Of all the problems touching teachers, that of their training in service is perhaps the most important. There is a great deal of very blind and ineffective effort expended each year in futile attempts to meet this problem. A great deal of required reading is done by teachers, and a great many meetings are attended which could be turned to better account if there were well-organized systems of training in service and of parallel promotional requirements.
Standardization by Measurement of Results
A third group of problems are those which have been referred to in the chapter on standardization. The results of classroom work must be evaluated and comparisons must be made on a large scale to guide the future work of the pupils. In some measure this is a problem for teachers. But so far as the individual class teacher is concerned, there will have to be dependence on central agencies for the collection of material which can be used in comparisons.
At the present time a large share of the standardizing material is being collected by private agencies. Men and women who are interested in the promotion of educational science are making individual studies and are bringing together bodies of comparative material. This is entirely legitimate so long as the movement of standardization and quantitative treatment of results is in what may be described as an experimental stage. As soon as the utility of measurements has been proved, it becomes a public obligation to provide agencies for this work.
The growth of the movement toward the addition in all large school systems of one or more officers whose duty it shall be to measure results has been commented on in earlier connections. There is a national organization of school-efficiency officers with a membership including representatives of some twenty of the leading systems of the country. This shows in a concrete way that the demand for central officers of standardization is beginning to be met.
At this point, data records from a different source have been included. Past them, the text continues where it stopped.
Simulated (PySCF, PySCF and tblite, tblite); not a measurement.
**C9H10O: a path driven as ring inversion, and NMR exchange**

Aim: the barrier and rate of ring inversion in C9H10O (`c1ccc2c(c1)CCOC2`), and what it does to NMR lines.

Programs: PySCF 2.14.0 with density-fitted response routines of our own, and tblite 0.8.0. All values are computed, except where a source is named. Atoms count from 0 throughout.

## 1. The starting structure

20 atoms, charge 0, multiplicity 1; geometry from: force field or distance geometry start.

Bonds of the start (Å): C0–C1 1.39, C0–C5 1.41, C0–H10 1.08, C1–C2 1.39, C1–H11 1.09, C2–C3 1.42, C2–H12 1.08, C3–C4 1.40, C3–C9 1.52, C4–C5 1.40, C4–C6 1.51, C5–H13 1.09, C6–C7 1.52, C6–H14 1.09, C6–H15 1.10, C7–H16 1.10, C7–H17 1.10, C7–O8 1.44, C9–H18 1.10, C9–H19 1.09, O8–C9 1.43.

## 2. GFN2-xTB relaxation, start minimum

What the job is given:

An Example of Public Recognition of the Need of Efficiency Measurements
A single example of a personal type may serve further to impress on the reader the character of this movement. Mr. S. A. Courtis, who is widely known as the author of a system of arithmetic tests, began his work in testing as a teacher in a private school for girls, the Liggett School of Detroit. He devised tests to find out how well his pupils were doing their work. He found at once that he needed comparative material because he saw that the success of his classes was in a measure a comparative matter. He published his first findings, and secured the coöperation of other interested teachers and school officers. Soon he became a center for arithmetic tests. He was compelled to give up more and more of his time and energy to a task which was broader in its scope than the task of teaching his classes. The school was intelligent enough to recognize this general service to all schools and gave him time and assistance in organizing his tests. The individual work of a scientific student thus began to develop. He was called to all parts of the country to discuss his methods and results, and centers of interest were established where his tests were used.
Ultimately Mr. Courtis was called to assist in the survey of New York City and in the surveys of other systems, notably Gary, Indiana. He was also asked to organize for the city of Detroit a department of investigation as a permanent division of the administration of the city schools.
Scientific Studies and Central Supervision
Example after example could be given of the organization of public supervision on the basis of private scientific investigation. These examples are important not only as exhibitions of the demand for more central supervision but also as demonstrations of the demand that all the larger problems of the school system be approached in the scientific spirit. The school system of this country, like all public institutions, has passed through the period of first organization. This was a period of urgent practical demands. Work had to be done by any means that came to hand. The situation was like all pioneer situations. In many cases teachers who were meagerly trained had to administer unorganized courses of study, and the public had to be satisfied with results which were, to say the least, uncertain. The pioneering period is not altogether passed yet, but there is wealth enough in most communities to support a more deliberate type of organization. There is a perfection of the instruments of education, an organization of the agencies of education, and a standardization of results which were impossible in earlier days.